As Elixir’s Machine Learning (ML) ecosystem grows, many Elixir enthusiasts who wish to adopt the new machine learning libraries in their projects are stuck at a crossroads of wanting to move away from their existing ML stack (typically Python) while not having a clear path of how to do so. I would like to take some time to talk to WHY I believe now is a good time to start porting over Machine Learning code into Elixir, and HOW I went about doing just this for two libraries I wrote: EXGBoost (from Python XGBoost) and Mockingjay (from Python Hummingbird).

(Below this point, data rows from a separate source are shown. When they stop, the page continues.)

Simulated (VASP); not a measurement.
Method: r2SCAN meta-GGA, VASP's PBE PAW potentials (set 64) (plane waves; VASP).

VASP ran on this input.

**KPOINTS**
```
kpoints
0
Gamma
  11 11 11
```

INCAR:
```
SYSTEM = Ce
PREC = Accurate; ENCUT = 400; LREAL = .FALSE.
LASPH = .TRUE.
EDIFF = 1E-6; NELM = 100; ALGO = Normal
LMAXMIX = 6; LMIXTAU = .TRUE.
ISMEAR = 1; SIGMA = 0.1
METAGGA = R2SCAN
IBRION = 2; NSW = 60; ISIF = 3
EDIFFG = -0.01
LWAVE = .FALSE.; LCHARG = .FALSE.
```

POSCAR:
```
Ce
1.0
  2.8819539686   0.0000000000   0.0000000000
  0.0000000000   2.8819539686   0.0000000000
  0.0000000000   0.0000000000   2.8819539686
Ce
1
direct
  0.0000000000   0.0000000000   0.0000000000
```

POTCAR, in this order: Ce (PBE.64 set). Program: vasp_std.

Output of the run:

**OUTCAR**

Why is Python not Sufficient?
There’s a common saying in programming languages that no language is perfect, but that different languages are suited for different jobs. Languages such as C, Rust, and now even Zig are known for their targeting systems development, while languages such as C++, C#, and Java are more commonly used for application development, and obviously there are the web languages such as JavaScript/TypeScript, PHP, Ruby (on Rails), and more. There are gradations to these rules of course, but more often than not there are good reasons that languages tend to exist within the confines of particular use cases.
Languages such as Elixir and Go tend to be used in large distributed systems because they place an emphasis on having great support for common concurrency patterns, which can come at the cost of supporting other domains. Go, for example, has barely (if any?) support for machine learning libraries, but it’s also not trying to cater to that as a target domain. For a long time,e the same could have been said about Elixir, but over the past two or so years, there has been a massive concerted push from the Elixir community to not only have support for machine learning, but to push the envelope with the maintaining state of the art libraries that are beginning to compete with the other dominant machine learning languages – namely Python.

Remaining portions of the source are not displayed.